FHWA has recently released a research paper that highlights the current state of the practice relative to the implementation of livability principles within the context of the Federal-aid highway program. The following excerpt provides a summary of The Role of FHWA Programs In Livability: State of the Practice Summary:
The research highlights the challenges facing Federal Highway Administration (FHWA) and other transportation agencies in changing traditional planning approaches and evolving institutional frameworks to more effectively incorporate livability principles. It offers a sampling of strategies and tools for implementing livability through different programs and agencies, and across various scales as they pertain to highway program planning and development.
The research conducted for the paper focused on identifying integrated highway projects that address livability from multiple perspectives, including a national literature review/scan coupled with technical knowledge of the research team and outreach to transportation practitioners. As a result of the literature scan, many different types of organizations and planning products, at different geographic levels, incorporating Federal, State, regional, and local programs and projects, were reviewed for livability practices and broad analytical observations.

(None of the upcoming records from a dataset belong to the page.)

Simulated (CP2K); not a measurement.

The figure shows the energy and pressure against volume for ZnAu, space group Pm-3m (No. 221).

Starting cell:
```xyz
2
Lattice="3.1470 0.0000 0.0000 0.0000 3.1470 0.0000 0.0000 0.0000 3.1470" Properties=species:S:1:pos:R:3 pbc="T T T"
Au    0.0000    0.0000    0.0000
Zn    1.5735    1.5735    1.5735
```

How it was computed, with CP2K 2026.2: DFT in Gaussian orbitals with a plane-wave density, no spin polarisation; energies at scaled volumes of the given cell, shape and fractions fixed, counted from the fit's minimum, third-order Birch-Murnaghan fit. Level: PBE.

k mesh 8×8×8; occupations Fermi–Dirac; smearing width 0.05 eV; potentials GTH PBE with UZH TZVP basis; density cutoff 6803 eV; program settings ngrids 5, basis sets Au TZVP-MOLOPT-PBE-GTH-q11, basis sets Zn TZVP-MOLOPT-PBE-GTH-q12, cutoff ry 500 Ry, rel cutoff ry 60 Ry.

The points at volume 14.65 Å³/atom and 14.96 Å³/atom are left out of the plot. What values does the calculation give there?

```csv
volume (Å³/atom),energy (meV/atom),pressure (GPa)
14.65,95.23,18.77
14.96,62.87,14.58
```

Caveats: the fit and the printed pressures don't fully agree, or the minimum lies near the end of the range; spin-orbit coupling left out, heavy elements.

Transportation plays an integral role in advancing the key principles of livable communities, as broadly defined through the Partnership for Sustainable Communities initiated by the U.S. Department of Housing and Urban Development (HUD), U.S. Department of Transportation (DOT), and U.S. Environmental Protection Agency (EPA) (HUD-DOT-EPA Partnership). However, at the transportation practitioner level, there remains significant interest in learning how to incorporate the livability principles into individual transportation plans, programs, and projects. There is also a need for effective guidance on implementation strategies and cross-agency coordination processes to integrate these principles with other Federal, State, regional, local and private sector plans and investments.
Livability in transportation is about integrating the quality, location, and type of transportation facilities and services available with other more comprehensive community plans and programs to help achieve broader community goals. It provides economic benefits to communities, businesses, and consumers. In practice, livable transportation systems accommodate a range of modes (walking, bicycling, transit, and automobiles) by creating mobility choice within more balanced multimodal transportation networks. This in turn helps support more sustainable patterns of development, whether in an urban, suburban, or rural context. Livable transportation systems can provide better access to jobs, community services, affordable housing, and schools, while helping to create safe streets, reduce energy use and emissions, reduce impacts on and enhance the natural and built environment, and support more efficient land use patterns.
Addressing these broader community goals can also help integrate planning processes between different agencies and levels of government. Livability is applicable at multiple scales—from urban or rural local projects, to regional plans, or at the State and Federal program level. This paper will guide discussion during FHWA’s planned regional livability workshops, intended to help advance livability within the context of the nation’s transportation infrastructure.